My blunt take: for your use case, the best path is **decoder-aware bandwidth extension**, not another blind waveform SR model hanging off the end like a decorative tax. If I had to rank the practical options for a voice-agent/TTS stack, it would be:

1. **24 kHz decoder-only retrain first**
2. **Residual high-band restorer conditioned on codec latents**
3. **A stronger non-diffusion decoder replacement with harmonic/phase priors**
4. **Single-step latent flow or distilled diffusion only as an optional HQ tier**

### What has actually worked in the literature

Three families keep showing up when people stop making charts and start making things that sound good.

**First:** direct spectral decoders. APNet2, APCodec, and ComplexDec all lean into direct amplitude/phase or complex-spectrum modeling instead of long waveform upsampling stacks. APNet2 reports better speech quality than APNet and Vocos at 22.05 kHz, APCodec targets streamable 48 kHz audio with 6.67 ms fixed latency, and ComplexDec pushes full-band 48 kHz codec decoding with complex spectral I/O for better robustness. ([arXiv][2])
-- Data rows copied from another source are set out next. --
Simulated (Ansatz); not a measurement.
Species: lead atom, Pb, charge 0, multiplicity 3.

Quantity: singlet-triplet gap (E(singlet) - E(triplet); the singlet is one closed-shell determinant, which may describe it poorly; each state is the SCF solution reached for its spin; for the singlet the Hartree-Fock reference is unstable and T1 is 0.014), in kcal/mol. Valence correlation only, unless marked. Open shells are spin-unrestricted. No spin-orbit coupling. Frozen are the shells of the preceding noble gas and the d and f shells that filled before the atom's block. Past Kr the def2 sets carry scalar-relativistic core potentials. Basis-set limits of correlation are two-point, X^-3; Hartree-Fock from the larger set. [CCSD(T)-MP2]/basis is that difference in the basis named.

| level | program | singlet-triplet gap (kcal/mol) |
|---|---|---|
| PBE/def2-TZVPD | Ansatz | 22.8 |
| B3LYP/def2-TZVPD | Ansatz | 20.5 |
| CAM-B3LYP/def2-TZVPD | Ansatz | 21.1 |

**Second:** harmonic or source-filter priors. This is a big one for speech. Comparative work on fast vocoders notes that Vocos is extremely fast, but complex-spectrogram prediction without a strong harmonic inductive bias can be less robust to F0 variation. HiFTNet adds a harmonic-plus-noise source/filter in the time-frequency domain and reports ground-truth-level subjective performance on LJSpeech while being much lighter than BigVGAN. Wavehax adds a harmonic prior plus 2D spectral modeling, and reports high-F0 robustness with less than 5% of HiFi-GAN V1’s MACs/params and over 4x faster CPU inference. ([arXiv][3])

**Third:** lightweight bandwidth-extension models that predict only the missing band. AP-BWE uses dual amplitude and phase streams with ConvNeXt backbones and reports SOTA speech BWE quality at both 16 kHz and 48 kHz while running very fast. MS-BWE extends that idea to flexible source/target sample rates with stage-wise blocks and teacher forcing, reporting one-stage 48 kHz generation at about 1271x real-time on a 4090 and about 59.7x real-time on CPU. BAE-Net targets unknown or varying effective bandwidths in streaming settings, and a 2024 DSP-informed paper shows that a very explicit exciter plus linear time-varying filter split can outperform plain black-box generators while using lighter exciters. ([arXiv][4])

### So what should *you* build?

#### 1) Start with a **24 kHz decoder-only retarget**, not 48 kHz

For speech TTS, 24 kHz is the highest-ROI first move. You only need to invent 8-12 kHz, instead of 8-24 kHz, and that is where a lot of the “tunnel” feeling disappears. Also, HiFiTTS-2 explicitly gives you large high-bandwidth training targets for this regime: about 36.7k hours for 22.05 kHz training and 31.7k hours for 44.1 kHz training. ([arXiv][5])

In your specific geometry, keep the **50 Hz token rate** and just retarget the decoder’s waveform geometry:

* 16 kHz: hop 320, win/n_fft 1280
* 24 kHz: hop 480, win/n_fft about 1920
* 32 kHz: hop 640, win/n_fft about 2560
* 48 kHz: hop 960, win/n_fft about 3840

That preserves the same **20 ms frame rate** and **80 ms window duration** in real time, which is exactly what you want. The expensive part of your decoder is the 50 Hz transformer trunk, so if you keep the token rate fixed, most of the extra cost lands in the output head and iSTFT, not in sequence modeling. That is a very favorable trade for realtime deployment.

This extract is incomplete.